St. Stephen's Church Hightown

....part of the local community.

JanAshtonDear All,

Lent starts on Ash Wednesday (shorter service 10.30am, longer service with hymns 7.30pm, do come!), March 6th. This year as our Lent discipline we are being encouraged to try new ways of praying. Our sermons in March are called ‘The Prayer Experiment’ and are answering the 5 W-Questions: ‘Who, What, Why, When, Where and How’ and asking us to experiment with our prayers.

Praying, which includes listening, thinking and talking to God, spending time with God, is the life blood of our faith. Our faith is about having a relationship with God and therefore, this talking and listening is essential. Like all relationships, over time they can become stale so trying something new can be enlivening. Or not!
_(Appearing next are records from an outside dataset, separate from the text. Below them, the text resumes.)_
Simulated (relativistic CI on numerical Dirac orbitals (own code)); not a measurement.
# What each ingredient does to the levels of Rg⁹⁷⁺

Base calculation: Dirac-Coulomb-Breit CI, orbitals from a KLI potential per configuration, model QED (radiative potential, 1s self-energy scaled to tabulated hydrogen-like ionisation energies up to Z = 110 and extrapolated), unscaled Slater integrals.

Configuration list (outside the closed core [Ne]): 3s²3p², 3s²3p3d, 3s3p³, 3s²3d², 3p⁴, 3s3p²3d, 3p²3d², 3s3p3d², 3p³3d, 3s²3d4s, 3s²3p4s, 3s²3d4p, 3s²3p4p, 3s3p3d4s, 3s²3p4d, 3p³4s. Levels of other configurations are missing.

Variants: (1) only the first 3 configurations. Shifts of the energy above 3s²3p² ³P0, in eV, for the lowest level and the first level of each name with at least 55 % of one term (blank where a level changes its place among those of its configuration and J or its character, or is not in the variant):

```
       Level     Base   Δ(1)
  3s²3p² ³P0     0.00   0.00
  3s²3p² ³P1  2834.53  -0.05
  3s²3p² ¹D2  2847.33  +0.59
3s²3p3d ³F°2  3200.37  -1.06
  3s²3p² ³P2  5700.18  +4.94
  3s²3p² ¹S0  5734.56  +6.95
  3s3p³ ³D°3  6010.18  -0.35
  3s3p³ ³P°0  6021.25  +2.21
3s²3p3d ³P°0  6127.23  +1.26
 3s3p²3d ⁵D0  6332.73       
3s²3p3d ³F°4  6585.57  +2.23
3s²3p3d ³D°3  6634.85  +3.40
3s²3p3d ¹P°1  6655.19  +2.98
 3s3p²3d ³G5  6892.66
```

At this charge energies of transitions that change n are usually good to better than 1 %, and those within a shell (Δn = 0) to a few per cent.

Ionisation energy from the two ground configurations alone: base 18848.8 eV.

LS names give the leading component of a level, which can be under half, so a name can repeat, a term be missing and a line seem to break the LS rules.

So, here’s the ‘How’ Experiment? Try it!

‘How’ do you pray? Sitting down, kneeling, walking? Perhaps at one time I’d have said it doesn’t matter so long as you’re praying. But we now know we are not just a mind in a body, like a laptop in a case. Our bodies are part of us and what we do with our bodies shapes our thinking. At school I was taught to pray ‘hands together eyes closed’ and that was to stop us being distracted.

Originally in Rome people seem to have stood to pray with their arms outstretched. Kneeling became fashionable in the Middle Ages. It was a position people adopted before a Lord or King, so this position was transferred to their faith as they thought of God as socially superior. In other cultures, there’s the same transference. Muslims, for example bow, kneel and then bow their heads to the ground in prayer, again these actions imitate the postures used in the presence of a King or Superior Person in Eastern Medieval cultures.

In some times and places, people lie face down on the floor to pray and it is thought praying like this makes the prayers more serious. In the past, monks or nuns might pray all night like this before taking their vows and a knight might pray like this before a battle.

Nowadays the most common posture of praying is sitting down. Differences are mostly about what you do with your hands: clasped together, flat together, open on your knees as if you were waiting to be given something from God, in the air as if you’re celebrating a goal being scored.

Here’s an Experiment for ‘How’- try praying standing up, try the different ways of holding your hands. Imagine standing before God. How is God looking at you?

Go to somewhere private - Lie down on your front with your arms outstretched - a bit like a lying down crucifix. Could you imagine being Christ on the cross? What very serious things might you pray in this position?

Sit on your sofa and imagine Jesus sitting down next to you. How does it seem to be praying like this? Try different hand positions.

Which did you like the best? Which will you never try again! What did you learn about yourself? What did you learn about God? Come and hear the other Experiments we are being asked to try - every Sunday in March. Let’s enliven our relationship with God in prayer.